This post was written by Rebecca Maller and Keri S. Bruce.
On June 13, 2014, the Massachusetts Senate passed S. 2022, beginning the process of joining 13 other states that prohibit companies from using celebrities’ identities after they die. The bill amends Section 3A of Chapter 214 of Massachusetts General Laws, and creates a post-mortem “Right of Publicity” interest. The bill prohibits commercial use of the name, image, and likeness of a “personality” for 70 years after his or her death without written permission from either the personality or “persons who collectively own more than 50 per cent of the aspect of the personality’s right of publicity that was commercially used . . . .” “Personality” is defined as “an individual whose identity has commercial value.” To garner the bill’s protection, however, the personality must be domiciled in Massachusetts as of the date of his or her death.

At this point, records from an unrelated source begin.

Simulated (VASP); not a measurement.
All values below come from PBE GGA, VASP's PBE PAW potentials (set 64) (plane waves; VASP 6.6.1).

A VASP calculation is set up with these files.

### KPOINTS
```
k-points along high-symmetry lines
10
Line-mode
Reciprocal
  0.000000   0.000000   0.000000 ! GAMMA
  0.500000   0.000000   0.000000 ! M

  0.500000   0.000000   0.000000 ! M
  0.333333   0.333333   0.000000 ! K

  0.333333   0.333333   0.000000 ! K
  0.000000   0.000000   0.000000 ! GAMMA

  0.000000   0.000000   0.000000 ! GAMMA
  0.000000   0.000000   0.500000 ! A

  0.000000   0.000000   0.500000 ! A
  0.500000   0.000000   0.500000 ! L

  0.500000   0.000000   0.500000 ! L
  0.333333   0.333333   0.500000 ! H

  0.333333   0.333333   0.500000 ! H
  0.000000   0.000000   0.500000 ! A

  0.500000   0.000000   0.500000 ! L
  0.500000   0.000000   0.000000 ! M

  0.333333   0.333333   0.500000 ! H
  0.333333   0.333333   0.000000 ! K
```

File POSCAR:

Championed by Massachusetts resident Bill Cosby and sponsored by Democratic State Senator Stanley Rosenberg of Amherst, the bill continues the trend of states providing additional publicity rights after death, as discussed in our earlier post regarding California’s protection of the rights of deceased soldiers who became famous because of their deaths. The bill—designed to control commercial exploitation of the benefits of the personality’s name and image following death—is merely an extension of the protection afforded a personality during his or her lifetime. Of the states providing this safeguard, Massachusetts’ bill ranks among the strongest protection by providing a 70-year period within which the statute applies, joining California (70 years), Indiana (100 years), and Tennessee (perpetual).
Why This Matters: If the Massachusetts House passes its version of the bill, Massachusetts will be one of only 14 states that provide post-mortem Right of Publicity protection. Other states in addition to those mentioned above include Arizona, Florida, Kentucky, Nevada, Ohio, Oklahoma, Pennsylvania, Texas, Virginia and Washington.